The Calgary Herald by Melanee Thomas 10 October 2012
A funny thing happened after the recent meeting between Alberta Premier Alison Redford and B.C. Premier Christy Clark. A common headline for news accounts about the meeting reported it was “short but not sweet.”
A number of my colleagues commented, “I thought women were supposed to be nicer and more co-operative in politics.
This kind of commentary misses the point about women and politics.
The idea that a contentious, adversarial process can be made “sweet” or “nice” simply by increasing the number of women involved at best misrepresents a great deal of research examining gender and politics. At worst, this interpretation relies on tired stereotypes and tropes about women.
Certainly, scholars contend that women do politics differently than men. It does not follow, however, that this necessarily involves being nicer, more co-operative, or nurturing.
When I think about how women do politics differently than men, three studies come to mind. The first study, published in 1994 in the American Political Science Review, concludes that women and men behave differently as policy committee chairs. Men interrupt to give their own opinion; women interrupt to ensure the process is fair. Interestingly, some men become more hostile as the proportion of women on a committee increases.
The second study, published in 2010 in Political Behavior, finds that when men are paired with each other to allocate money to groups, they are more concerned with “winning” and “beating the other team” than with their own ideas about how to best distribute the cash. This is reversed when men are paired with women.
The third study, published in the American Political Science Review earlier this year, finds that women and men tend to have equal voice and authority in deliberative, political bodies when there are a) few women, but unanimous decision rules, or b) many women, and majority decision rules. The study’s authors conclude that institutional procedures and design can effectively mitigate inequality in politics.
Note how none of these studies cite how women can change politics because they are nice, co-operative or sweet. Note how research shows that women’s presence in politics can change the behaviour of men, at times through increasingly hostile reactions. Note how scholars suggest that increasing the number of women in politics may lead to different policy outcomes, because women do some, but not all, aspects of politics differently than men.
How might women change politics in Canada? Adversarialism and opposition are built into our political process. This probably won’t change by increasing the number of women in the process, and it’s not clear to me that it should.

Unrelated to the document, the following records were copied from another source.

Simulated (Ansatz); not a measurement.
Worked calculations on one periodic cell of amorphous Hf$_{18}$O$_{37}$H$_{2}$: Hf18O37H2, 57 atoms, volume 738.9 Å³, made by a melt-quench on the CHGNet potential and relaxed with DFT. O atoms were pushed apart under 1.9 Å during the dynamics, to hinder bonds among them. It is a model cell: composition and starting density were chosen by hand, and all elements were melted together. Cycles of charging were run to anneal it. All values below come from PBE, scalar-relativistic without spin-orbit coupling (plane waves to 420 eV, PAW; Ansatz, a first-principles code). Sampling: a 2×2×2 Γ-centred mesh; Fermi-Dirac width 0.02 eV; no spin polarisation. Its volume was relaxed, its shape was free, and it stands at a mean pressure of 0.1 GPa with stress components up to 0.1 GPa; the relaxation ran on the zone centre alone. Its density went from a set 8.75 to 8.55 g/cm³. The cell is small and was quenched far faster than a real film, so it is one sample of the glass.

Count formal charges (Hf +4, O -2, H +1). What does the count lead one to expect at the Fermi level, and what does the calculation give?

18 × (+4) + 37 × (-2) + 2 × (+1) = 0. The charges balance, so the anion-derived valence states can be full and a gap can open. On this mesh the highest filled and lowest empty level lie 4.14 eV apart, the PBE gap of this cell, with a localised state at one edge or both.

What is clear to me, though, is that two premiers held a publicized, bilateral, arguably spurious meeting designed to distract the B.C. electorate from other issues that may cost Clark the 2013 election. Though the content of the meeting was not new, it is worth pointing out that Clark and Redford appear to agree on two very contentious issues related to the Enbridge pipeline — the environment and First Nation’s rights. I wouldn’t say that these premiers arrived at this agreement because they are women. I would say, though, this part of the story is lost when gender stereotypes are used to frame this meeting as “frosty” and “not sweet.”
It is also clear that Clark and Redford’s disagreement on royalties is hardly as contentious or adversarial as other political quarrels in Canada’s recent political past. Danny Williams’ famous “ABC” campaign against Stephen Harper’s Conservatives was openly hostile. By comparison, Clark and Redford are engaging in a discussion that is both as public as, and more constructive than, the Williams-Harper spat.
Canadians shouldn’t think of women in politics like a spoonful of sugar in their morning coffee: adding more won’t make politics any sweeter. Instead, we should develop realistic expectations about how the political process might change if more women were involved.
Melanee Thomas is an assistant professor in the department of political science at the University of Calgary.